A Kelmscott Senior High School school student will fly to Adelaide later in the year after winning a statewide agricultural competition.

Year 10 student Abby Fouweather is 15-years-old and competed in the WA Youth Cattle Handlers Camp on April 20-22 where handlers were tested on their skills in controlling, leading, feeding, washing and parading cattle.

The event was held at Brunswick Junction Show Grounds about two-and-a-half hours south of Perth.

Abby competed against older and more experienced students and won the Herdsman Award for the most points scored in all activities.

She was one of about 100 students who attended the camp, which included other Year 10, 11 and 12 students from KSHS.

When she found out she had won she was shocked.

“We left the event so we could get home on time,” she said.

“The next day I got an email. I was overwhelmed.”

She said her family was equally rapt with the news.

“Mum was over the moon as well, we’re all really excited about it. It was definitely worth it.”

As prize for winning the Herdsman Award Abby received an all-expenses-paid trip to Adelaide in July to compete in the South Australian Junior Heifer Expo paid for by the WA Youth Cattle Handlers Camp.

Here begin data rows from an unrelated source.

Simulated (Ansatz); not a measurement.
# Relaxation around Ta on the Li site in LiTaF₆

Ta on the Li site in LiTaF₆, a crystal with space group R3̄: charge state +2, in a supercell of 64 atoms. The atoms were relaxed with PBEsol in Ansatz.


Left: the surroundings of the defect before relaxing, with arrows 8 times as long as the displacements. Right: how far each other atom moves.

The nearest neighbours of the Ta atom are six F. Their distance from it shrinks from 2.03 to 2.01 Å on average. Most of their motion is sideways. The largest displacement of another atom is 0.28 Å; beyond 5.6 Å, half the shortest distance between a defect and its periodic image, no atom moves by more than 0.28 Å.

About 200 people aged between 8 to 23-years-old attend the four-day Expo each year and Abby will go up against some of the best junior livestock handlers in the country.

The top prize at the event will be a four-month scholarship study tour of North America.

Abby and her mum will be heading along with her mum and they had already sorted out much of their itinerary.

She had loved horses for years but said there was a bigger industry for handling cattle.

“Horses are a great sideline but cows are the future.”